Only thing is, the game means a great deal in the way that he himself represents a great deal. And making light of what Aric Heffelfinger did in Beaver Stadium that spring day exactly eight years ago would be one wrong eclipsing three rights.
Because without being too blue and white corny about it, Aric Heffelfinger and the 2002 Blue-White football game are what is right about Penn State. And what is right about Penn State football.
And, most importantly, what is right about Aric Heffelfinger.
Two minutes into a 30-minute cold call phone conversation with Heffelfinger, you can tell he’s a decent guy. First, he didn’t hang up. Second, he was a good sport and agreed to talk about the biggest game of his Penn State career.
Either he didn’t know he was potentially the one-line set-up of some State College sportswriter, or he didn’t care. Or, most accurately, he’s just a trusting kind of guy.
The kind of guy who hails from Seward, Pa., ‘where there’s no stoplight and you can walk from one end of the other in about 15 minutes,’ Heffelfinger said.

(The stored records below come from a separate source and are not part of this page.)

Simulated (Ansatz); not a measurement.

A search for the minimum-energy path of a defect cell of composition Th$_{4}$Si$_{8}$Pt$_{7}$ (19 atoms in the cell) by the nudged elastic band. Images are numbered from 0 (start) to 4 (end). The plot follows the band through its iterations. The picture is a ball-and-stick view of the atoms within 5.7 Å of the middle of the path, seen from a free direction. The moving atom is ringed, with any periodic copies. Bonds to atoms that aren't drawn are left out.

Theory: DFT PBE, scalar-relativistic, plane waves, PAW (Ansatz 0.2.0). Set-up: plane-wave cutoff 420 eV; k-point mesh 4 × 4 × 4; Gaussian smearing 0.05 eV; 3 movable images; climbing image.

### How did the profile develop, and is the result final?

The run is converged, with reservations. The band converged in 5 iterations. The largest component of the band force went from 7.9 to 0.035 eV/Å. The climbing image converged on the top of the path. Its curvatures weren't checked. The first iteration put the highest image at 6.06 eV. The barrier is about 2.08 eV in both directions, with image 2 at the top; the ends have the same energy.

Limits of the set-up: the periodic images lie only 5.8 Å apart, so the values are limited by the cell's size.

The kind of guy who marries a girl knew in Laurel Valley High School – ‘but we weren’t high school sweethearts. We were just friends back then.’ They’re newlyweds now, having married last summer. They live in Herndon, Va. Erin is a third-grade teacher, he is an architectural engineer.
He’s the kind of guy who got his bachelor’s and master’s concurrently at Penn State, on a five-year plan necessitated by rigorous academics and not by all-state partying. Took chemistry, physics and calculus II — his first semester. Finished with a 3.82 grade point average.
‘You’re too good to be true. Is your name Opie? Is your hair red?’ I asked him, not realizing the Ron Howard reference from the 1960s Andy Griffith Show might be lost on someone born two decades after the show was cancelled.
‘Uh, no. It’s brown,’ he said.
I love this guy.
A Penn State kind of guy.
A Penn State football team preferred walk-on kind of guy.
SCORING DRIVES
Get this: Heffelfinger played golf his sophomore year of high school. ‘My brother is two years older than me,’ he says, ‘and I thought it would be nice if we were on the same team.’ Of course — he’s that kind of guy.
He did play for Laurel Valley as a junior and senior. He ran for more than 1,200 yards as a junior and 1,600 yards as a senior. He scored 25 touchdowns – in just his last season.
So Heffelfinger entered Penn State in the fall of 2001, guaranteed a spot in the locker room and a place on the scout team. Nothing more. Certainly not a scholarship. At 6-foot-2 and 220 pounds, with 4.6 speed in the 40, he brought some strong physical tools to the table.
He didn’t play a down in 2001, as the Nittany Lions did little right that season but get Joe Paterno his 324th’s career win. Larry Johnson was the squad’s top rusher, gaining all of 337 yards – for the season.
Heffelfinger didn’t say so, but he had to figure that he was going to get some carries in 2002.
‘I always felt that I could do it,’ he said. ‘I saw the type of success I had on the practice field, against the same players, and I thought I could do well.’
So what happened on that third Saturday in April in 2002 didn’t surprise at least one person. It did not surprise Aric Heffelfinger.
Heffelfinger carried the ball only five times that game – the Zack Mills vs. MRob Debate was in full bore. He ran for 92 yards, with a long of 51 yards.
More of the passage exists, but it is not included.